Lawmaker says he won’t hold town halls because of ‘people screaming’

“Just having a town hall setting where people are screaming doesn’t make a lot of sense,” Rep. Renacci said.

U.S. Rep. Jim Renacci (R-OH) speaks at a GOP Get Out the Vote rally in Independence, Ohio in 2014. CREDIT: AP Photo/Mark Duncan, File
U.S. Rep. Jim Renacci (R-OH) speaks at a GOP Get Out the Vote rally in Independence, Ohio in 2014. CREDIT: AP Photo/Mark Duncan, File

Rep. Jim Renacci (R-OH) told a local radio station on Tuesday that he doesn’t intend to hold any town halls because “just having a town hall setting where people are screaming doesn’t make a lot of sense.”

Renacci said that if his constituents have concerns, he’s happy to meet with them one on one.

“What I’ve tried to do is offer individual meetings — I’ve got time in the office, what I call office time, that people can come and meet, and talk with me on an individual basis,” Renacci told host Jasen Sokol. “Sad thing is, Jason, a lot of people say to me, ‘I’m not coming unless you do a town hall with 150 people.’ Well if you have a concern, you can come to my office and we can talk about it.”

You can listen to his comments below, starting at 9:00:


Renacci also said that a lot of the requests for town halls have been coming from out of state.

“A lot of times I see the people and they hit my Facebook account saying you won’t do a town hall, and we have staff that look at those, some of those are from California, some of them are from out of the country, out of state,” he said, adding that some requests from his constituents are people that he has met with before. “It just seems to be a tendency to say, ‘he’s not willing to confront,’ and the interesting thing is, I actually like confrontation, I like the idea, as long as it’s not 100 people screaming.”

When Renacci was running for congress, however, he sang a very different tune.

During his first campaign in 2010, Renacci attacked incumbent Rep. John Boccieri (D), for failing to show up to several town hall-style meetings set up by Renacci’s campaign.


“It is deeply troubling to see that our current Congressman is so ashamed of his record that he refuses to face his own constituents in an open forum and listen to their mounting questions and concerns about his policies,” Renacci said in a press release.

In 2012, Renacci fought again for his seat after Ohio’s Republican legislature redrew the state’s district lines, eliminating two seats and overlapping his district with that of Democratic Rep. Betty Sutton.

“In a stunning and stark contrast, there is no record of Congresswoman Betty Sutton, who has been in office for the better part of a decade, ever holding a single in-person town hall meeting open to the general public — and she certainly has never done so while running to represent the 16th District,” a Renacci campaign news release said, according to Politifact Ohio, who found evidence of Sutton holding several town halls and rated Renacci’s claim “false.”

Now, however, it’s Renacci who’s been accused of dodging his constituents.

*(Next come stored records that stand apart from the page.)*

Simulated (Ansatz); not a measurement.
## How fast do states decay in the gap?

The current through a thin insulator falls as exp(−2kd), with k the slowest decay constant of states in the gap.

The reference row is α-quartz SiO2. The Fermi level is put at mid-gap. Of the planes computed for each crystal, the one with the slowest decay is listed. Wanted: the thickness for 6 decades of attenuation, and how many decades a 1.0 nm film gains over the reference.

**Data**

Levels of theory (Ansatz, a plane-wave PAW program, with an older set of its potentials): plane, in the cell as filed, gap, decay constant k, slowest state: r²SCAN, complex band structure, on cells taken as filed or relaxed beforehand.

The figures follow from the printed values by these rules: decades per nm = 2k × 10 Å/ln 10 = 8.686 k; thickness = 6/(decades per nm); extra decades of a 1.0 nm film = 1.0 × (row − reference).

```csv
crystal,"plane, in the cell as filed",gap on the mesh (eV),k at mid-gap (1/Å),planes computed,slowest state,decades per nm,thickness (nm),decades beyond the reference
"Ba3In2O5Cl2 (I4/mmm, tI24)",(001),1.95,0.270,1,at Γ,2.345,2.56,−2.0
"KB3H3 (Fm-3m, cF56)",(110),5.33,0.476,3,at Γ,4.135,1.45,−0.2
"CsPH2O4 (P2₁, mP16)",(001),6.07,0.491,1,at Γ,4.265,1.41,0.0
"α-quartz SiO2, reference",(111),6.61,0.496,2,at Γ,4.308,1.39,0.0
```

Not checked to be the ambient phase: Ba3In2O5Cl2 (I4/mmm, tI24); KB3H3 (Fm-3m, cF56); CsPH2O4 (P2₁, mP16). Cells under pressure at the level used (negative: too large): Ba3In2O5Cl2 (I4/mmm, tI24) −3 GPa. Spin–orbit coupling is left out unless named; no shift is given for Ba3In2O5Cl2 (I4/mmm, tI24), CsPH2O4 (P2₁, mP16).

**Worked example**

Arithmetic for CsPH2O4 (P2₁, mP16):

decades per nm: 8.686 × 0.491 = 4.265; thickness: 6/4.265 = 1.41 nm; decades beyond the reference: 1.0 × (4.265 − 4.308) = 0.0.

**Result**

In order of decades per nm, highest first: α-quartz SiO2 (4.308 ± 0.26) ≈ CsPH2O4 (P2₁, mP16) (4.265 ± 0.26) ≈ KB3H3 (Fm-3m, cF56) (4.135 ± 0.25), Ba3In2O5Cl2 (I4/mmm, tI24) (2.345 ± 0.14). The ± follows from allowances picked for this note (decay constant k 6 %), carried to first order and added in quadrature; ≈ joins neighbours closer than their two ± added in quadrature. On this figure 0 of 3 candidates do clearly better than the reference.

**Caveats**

In February, he posted on his Facebook page about “a great town hall this morning with concerned citizens about the need for tax reform.” Underneath the post are over a hundred comments, many of them from constituents saying that the “town hall” was not on his calendar and was not actually open to the general public.


“I called and asked about when you were having a town hall and was told none were scheduled. Christine and Shayla in your office said this was NOT a town hall, but was a campaign event. When will you be having an actual town hall open to the public? The website does not list any upcoming,” a woman who’s Facebook profile puts her in Renacci’s district replied. “You can hardly call it a town hall if you don’t invite the public,” another said.

Later in February, some of Renacci’s frustrated constituents planned a town hall of their own and invited their congressman to attend, an increasingly popular tactic citizen groups are employing in response to GOP reluctance to hold town halls.

Renacci didn’t attend, telling local media that his schedule had been booked for months and he had another obligation.

In March, Renacci announced his intention to run for governor of Ohio in 2018.